The report mentioned that 17 states/UTs had over 33 per cent of their geographical area under forest cover, even as Minister for Environment, Forest and Climate Change Bhupender Yadav reaffirmed the government’s resolve to not only conserve forests quantitatively but also qualitatively enrich them.

However, an analysis by noted environmentalist Sunita Narain, Director General of the Centre for Science and Environment (a not-for-profit public interest research and advocacy organisation), has shown that the real picture is far from rosy.

Narain has noticed a glaring discrepancy between what is officially recorded as forest area (77.53 million hectares) and the actual forest cover (51.66 million hectares) that exists on that recorded area.

According to her, 34 per cent of the area classified as forests — 25.87 million hectares — is conspicuous by its absence from the government’s assessment. She says the India State of Forest Report ‘does not explain what is happening to this huge tract of forest land — equal in size to the state of Uttar Pradesh.’

Undoubtedly, ISFR-2021 is an important document that is expected to guide policy-makers regarding decisions for the sustainable management of forest and tree resources in the country, but everything contained in it should not be treated or projected as the gospel truth by the government.

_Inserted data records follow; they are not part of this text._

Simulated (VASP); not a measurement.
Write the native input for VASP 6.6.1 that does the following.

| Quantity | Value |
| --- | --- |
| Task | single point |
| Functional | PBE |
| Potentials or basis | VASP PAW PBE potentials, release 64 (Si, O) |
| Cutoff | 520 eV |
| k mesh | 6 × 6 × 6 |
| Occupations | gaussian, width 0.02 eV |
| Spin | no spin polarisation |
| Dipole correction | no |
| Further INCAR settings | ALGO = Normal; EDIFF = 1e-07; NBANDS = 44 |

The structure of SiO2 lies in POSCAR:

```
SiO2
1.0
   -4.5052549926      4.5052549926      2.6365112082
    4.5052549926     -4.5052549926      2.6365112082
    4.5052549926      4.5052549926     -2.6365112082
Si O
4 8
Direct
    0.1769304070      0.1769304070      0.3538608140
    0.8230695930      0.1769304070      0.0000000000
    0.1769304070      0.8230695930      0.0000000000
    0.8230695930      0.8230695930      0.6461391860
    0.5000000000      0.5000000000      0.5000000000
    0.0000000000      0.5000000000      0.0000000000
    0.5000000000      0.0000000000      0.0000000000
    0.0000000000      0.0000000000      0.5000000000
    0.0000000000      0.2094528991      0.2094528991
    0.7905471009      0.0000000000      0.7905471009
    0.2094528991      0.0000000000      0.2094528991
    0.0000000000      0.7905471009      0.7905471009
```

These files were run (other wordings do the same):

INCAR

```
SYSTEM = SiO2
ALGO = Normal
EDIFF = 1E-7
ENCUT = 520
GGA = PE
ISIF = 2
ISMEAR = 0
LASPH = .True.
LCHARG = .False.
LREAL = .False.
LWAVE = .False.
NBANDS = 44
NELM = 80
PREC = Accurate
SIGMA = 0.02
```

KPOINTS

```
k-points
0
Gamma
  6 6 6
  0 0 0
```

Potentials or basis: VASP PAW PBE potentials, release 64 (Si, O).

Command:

The findings of independent researchers should also be taken into account so as to accurately assess the green cover and do course correction, wherever required. The forest survey should strike a balance between ground-truthing and the use of satellite imagery for data collection and interpretation.

The Centrally sponsored National Mission for a Green India needs much better monitoring and implementation. It’s worrying that almost one-fifth of the funds released to states and UTs for carrying out afforestation activities under this mission have remained unutilised. There is no room for complacency when India’s priceless woodlands are at stake.